Jennifer Lawrence and Bradley Cooper star in “Silver Linings Playbook.” Photo by JoJo Whilden/© 2012 The Weinstein Company.
Producer Bruce Cohen, a best-picture nominee for his work on “Silver Linings Playbook,” has been obsessed with the Academy Awards since he was 8. During a recent interview at his Hollywood Hills home, looking dapper in plaid pants and shoulder-length blond curls , Cohen exuberantly recalled how his grandmothers, who were babysitting at the time, allowed him to stay up late to watch his first Oscar telecast at his childhood home in Falls Church, Va. “It was love at first sight,” he said. “I thought it was the most glamorous, most spectacular thing I had ever seen, and I decided that night that I was going to win an Oscar one day.”
Cohen — who ran away from home, albeit for only an hour, when his parents refused to let him stay up to watch the Oscars a couple of years later — has more than realized his dream. A place of honor in his office is reserved for his best-picture Oscar for 1999’s “American Beauty,” the searing story of two generations of a suburban family in crisis. “It was in the living room for a while, but then I thought that was a bit gauche,” he said.
Cohen’s second Oscar nod came a decade later, this time for “Milk,” the much-lauded biopic about the life of gay activist and San Francisco Mayor Harvey Milk, who was assassinated while in office in 1978. In 2011, Cohen produced the Academy Awards telecast along with Dan Mischer.
And now he is up for his third Oscar, for “Silver Linings Playbook,” David O. Russell’s offbeat comedy-drama about a bipolar young teacher (Bradley Cooper) and his tempestuous relationship with a troubled widow, played by Jennifer Lawrence. But the joy of an Oscar nod never gets old, Cohen said. His response to his own third nomination was “to scream at the top of my lungs,” he said.
When the conversation turned to what helped prepare Cohen, now 51, to become a producer in the first place, he said he honed his political and organizational skills while serving as a leader within the National Federation of Temple Youth, and later at Yale, where he headed the campus’ United Jewish Appeal drive.
A week after graduating from Yale in 1983, Cohen flew out to Los Angeles to take a clerical job at Warner Bros., where he talked his way into an internship run by the Directors Guild of America and wound up working on the set of Steven Spielberg’s “The Color Purple” in the mid-1980s.
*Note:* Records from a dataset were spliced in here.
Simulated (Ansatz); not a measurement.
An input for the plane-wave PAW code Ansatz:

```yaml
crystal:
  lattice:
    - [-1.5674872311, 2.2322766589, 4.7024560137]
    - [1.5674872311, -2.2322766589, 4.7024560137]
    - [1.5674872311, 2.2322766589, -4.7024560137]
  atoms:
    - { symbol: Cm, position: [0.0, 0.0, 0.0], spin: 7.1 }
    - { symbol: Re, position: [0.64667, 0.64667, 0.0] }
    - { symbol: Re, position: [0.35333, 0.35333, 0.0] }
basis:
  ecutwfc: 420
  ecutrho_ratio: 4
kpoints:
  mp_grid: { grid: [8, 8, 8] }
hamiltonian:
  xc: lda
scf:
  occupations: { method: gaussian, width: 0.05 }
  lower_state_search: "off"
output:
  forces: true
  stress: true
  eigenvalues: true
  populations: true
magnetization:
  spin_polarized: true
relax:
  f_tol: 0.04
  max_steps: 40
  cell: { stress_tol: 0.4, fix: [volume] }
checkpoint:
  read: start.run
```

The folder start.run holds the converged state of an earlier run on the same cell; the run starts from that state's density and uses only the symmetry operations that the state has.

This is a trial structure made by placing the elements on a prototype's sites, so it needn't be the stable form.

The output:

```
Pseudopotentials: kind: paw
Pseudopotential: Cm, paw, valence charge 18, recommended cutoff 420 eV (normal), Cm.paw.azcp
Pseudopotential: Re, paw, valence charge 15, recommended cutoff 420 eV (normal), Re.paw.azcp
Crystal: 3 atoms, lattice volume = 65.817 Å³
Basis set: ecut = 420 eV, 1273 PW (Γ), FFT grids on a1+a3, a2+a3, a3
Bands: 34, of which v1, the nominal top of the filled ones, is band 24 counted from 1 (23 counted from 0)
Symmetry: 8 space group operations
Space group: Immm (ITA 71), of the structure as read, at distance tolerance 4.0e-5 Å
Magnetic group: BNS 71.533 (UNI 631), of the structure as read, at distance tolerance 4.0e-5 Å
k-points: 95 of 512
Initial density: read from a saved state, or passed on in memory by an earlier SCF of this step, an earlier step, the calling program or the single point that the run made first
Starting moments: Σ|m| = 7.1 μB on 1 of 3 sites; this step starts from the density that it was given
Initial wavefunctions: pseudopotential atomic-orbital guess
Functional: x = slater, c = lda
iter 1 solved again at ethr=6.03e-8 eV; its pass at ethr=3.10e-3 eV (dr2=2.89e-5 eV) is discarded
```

But he didn’t go out of his way to meet the uber-director. “I was a pisher, and what I figured out is that not only didn’t he know me, but I didn’t want him to know me just yet,” Cohen said. “My job was to keep my head down and work for the first and second assistant directors.”
But Spielberg did end up noticing Cohen — initially for his work with the children on the set — and a collaboration began that eventually led to Cohen producing “The Flintstones” for Spielberg’s Amblin Entertainment in 1994. However, there was one matter of business to take care of before Cohen accepted the job: He felt he needed to come out as a gay man to Spielberg — even though not many people were gay and out in Hollywood back in the early 1990s, Cohen said. Spielberg, it turns out, was nonplussed and said to Cohen, “Why do you think I would care?”

Producer Bruce Cohen Photo by Matt Petit/©A.M.P.A.S.
The following year, Cohen co-founded Out There, which was among the first activist coalitions of gays and lesbians in Hollywood, and it was during the group’s early years that he and fellow member Dan Jinks became producing partners and zeroed in on a screenplay by Alan Ball that would become “American Beauty.”
“It was the best script I’ve ever read, to date, in my life,” Cohen said. “But all the studios initially thought it was too dark, too weird and controversial.” Undaunted, Cohen drew on his relationship with executives at Spielberg’s DreamWorks SKG to push the project, which was quickly picked up by the then-fledgling studio and received a green light within months.
“American Beauty” — Cohen’s first effort as an independent producer — went on to receive not only rave reviews, but also to sweep the Oscars with five awards, including a screenwriting prize for Ball and a best-actor statuette for actor Kevin Spacey.
“Milk” also seemed like a hard sell when Cohen first signed on to the film in the mid-2000s. “It was gay-themed, and about a gay politician who gets killed at the end, which doesn’t fit any of the financial models for a how a movie finds audiences and makes money,” said Cohen, who is now president of the American Foundation for Equal Rights, which is managing and running the California Supreme Court case to overturn Proposition 8. The filmmakers found a solution to that problem by casting the critically acclaimed but bankable Sean Penn in the title role.
Cohen had set up his own production company in 2010 when Donna Gigliotti of The Weinstein Co. invited him to help her produce Russell’s “Silver Linings Playbook,” along with Jonathan Gordon (“Good Will Hunting”). Cohen jumped at the chance because he was a fan of Russell’s previous films, including “Flirting With Disaster” and “The Fighter,” and, he said, he also was riveted by the characters at the heart of “Silver Linings’ ” edgy romantic comedy. “It was ‘boy meets girl,’ but it was the most f----d-up boy and the most disturbed girl you’re ever going to meet — and they’re mean to each other,” he said. “The characters are uncompromising, and they don’t make any concessions to what one might think of as the traditional Hollywood protagonist.”
During the 33-day shoot in Philadelphia and beyond, Cohen oversaw both financial and creative choices, including the decision to tone down Cooper’s bipolar outbursts early in the film. “We found that a little went a long way,” he said.
Cohen said he relates to the marginalized character, in part, as a gay man, in a state where his own marriage is not yet recognized as legal. “On any film, I immediately identify with the characters who are thought of as ‘less than,’ ” he said.